Shareholders in the Property Fund (FP) approved last week the secondary listing of the closed-end fund on the Warsaw Stock Exchange (WSE), hoping to bolster demand for shares, which will be available to a larger pool of international investors. The listing had already been approved in principle this April.
Initially there will be a technical listing without shares being sold, based on a listing memorandum that doesn’t require the approval of regulatory bodies. Greg Konieczny, fund manager at FP, said that the memorandum would be drawn up in 10 weeks, while it will take another two to three weeks to obtain additional approvals.
However, this could be delayed if the depositary link between Romania and Poland is not established.
“Up to now, we have been able to attract more than EUR 600 million of fresh investments in the Romanian market, a situation that hasn’t happened in years. We plan to continue to do this but we need some support from local authorities. We can’t say everything is great and when investors come and hear about the issue with the link, they say: ‘If they don’t want you, why should we invest in the fund?’” said Konieczny.
Once listed on the WSE, the FP will look to increase liquidity by attracting international investors and facilitating accelerated book-building placements or individual trades on the WSE.
The FP will be advised on this transaction by a consortium comprising JP Morgan, the investment bank, and UniCredit Group as global coordinators, and KBC Securities, the brokerage, as co-manager.

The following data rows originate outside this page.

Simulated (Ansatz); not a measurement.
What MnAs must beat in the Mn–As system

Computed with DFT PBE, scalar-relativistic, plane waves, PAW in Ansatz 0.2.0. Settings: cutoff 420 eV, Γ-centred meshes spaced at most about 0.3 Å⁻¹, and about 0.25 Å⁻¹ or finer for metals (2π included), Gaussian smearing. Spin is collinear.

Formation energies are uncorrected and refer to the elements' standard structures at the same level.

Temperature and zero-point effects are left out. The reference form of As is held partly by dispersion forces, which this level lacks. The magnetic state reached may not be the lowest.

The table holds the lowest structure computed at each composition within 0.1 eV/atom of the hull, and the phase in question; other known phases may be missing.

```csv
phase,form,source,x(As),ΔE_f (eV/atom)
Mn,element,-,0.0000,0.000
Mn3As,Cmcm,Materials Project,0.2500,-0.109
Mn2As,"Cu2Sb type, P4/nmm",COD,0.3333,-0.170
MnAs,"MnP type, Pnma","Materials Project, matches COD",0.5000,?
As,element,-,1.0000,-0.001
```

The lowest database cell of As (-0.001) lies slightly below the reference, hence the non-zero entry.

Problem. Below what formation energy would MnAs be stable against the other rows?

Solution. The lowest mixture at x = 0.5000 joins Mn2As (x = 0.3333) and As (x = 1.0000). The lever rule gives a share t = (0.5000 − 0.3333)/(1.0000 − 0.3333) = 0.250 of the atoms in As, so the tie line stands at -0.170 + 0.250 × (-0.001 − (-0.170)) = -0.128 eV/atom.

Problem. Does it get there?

Deloitte has been selected as auditor, while law firms Weil and PeliFilip will act as the banks’ international and domestic counselors. The issuer’s international and domestic counsel is currently going through the tender procedure.
The secondary listing has estimated costs of RON 10.7 million (EUR 2.4 million).The fund has capped the consortium’s fees and expenses at EUR 1 million, while around EUR 500,000 will go to the law firms.
The FP had a market capitalization of EUR 1.52 billion in May, with an average daily turnover of EUR 4.45 million. Its largest shareholders are US hedge fund Elliott Associates with a 13.9 percent stake and British investment management firm City of London, which holds 7.2 percent of the shares.